In his essay “The Talent of the Room” [January 1994], Michael Ventura describes the room as the place where the writer’s creativity emerges. But the room doesn’t belong only to writers. It belongs to all artists, whether they create writing, music, painting, or sculpture. It is the process of creativity inherent in all art forms. The courage, the pain, the ability to move out of the way so that real inspiration can come through is what art is about.

I disagree with Ventura that working with words is unlike working with color or sound or stone or movement. Each art form is full of secrets that are revealed as you go more deeply, and each leads to the same destination. For Ventura it is the soul. I see it as truth.

Ventura says that locking yourself up in the room is called being a writer. I say it’s called being an artist. What Ventura describes is called elitist.

Mallory Geitheim Fairfax, California

Michael Ventura [“The Talent of the Room,” January 1994] seems to think writers have a corner on the talent for being alone. But many people spend time alone in a room on a regular basis — to study, to paint, to make furniture, to watch television, to repair watches, to sew, to meditate, to read. We writers shouldn’t pretend that we’re the chosen few who can enjoy or suffer solitude. Music, painting, and gardening can be done alone and can also reveal your soul. The talent for being alone and being creative is not reserved for the gifted few. There is an artist in all of us.

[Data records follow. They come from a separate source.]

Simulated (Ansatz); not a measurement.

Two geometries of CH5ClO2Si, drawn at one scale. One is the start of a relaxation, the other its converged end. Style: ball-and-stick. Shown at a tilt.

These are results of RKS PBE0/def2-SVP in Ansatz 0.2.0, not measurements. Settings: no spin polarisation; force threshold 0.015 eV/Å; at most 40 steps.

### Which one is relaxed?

Ventura suggests that we meet “the demands of solitude,” that we pull away from people to confront the truth about ourselves. He’s right, to a degree, but we also have to connect with people. If we are not connected, if we are wholly within ourselves, we can be among people and still feel isolated. Conversely, it is possible to be alone and feel connected. I am alone writing this letter, but three individuals are with me at this instant because I have their concerns in mind. My writing opens me up and connects me to people in an intense way, and that is what can be so scary about any creative act. (Perhaps Ventura is right that a writer’s psyche is more at risk, that writers bare more of their souls; I don’t know. Ask Mozart. Ask Danielle Steel.) It’s scary to take an honest look inside ourselves precisely because there are so many people in there offering us gifts and making demands.

Art has the power to connect. It requires that you reveal yourself in front of the world. It is not an isolating activity per se. If I feel isolated while creating, if I feel lonely, my art will suffer unless I use it to reconnect. I’d be better off talking to someone.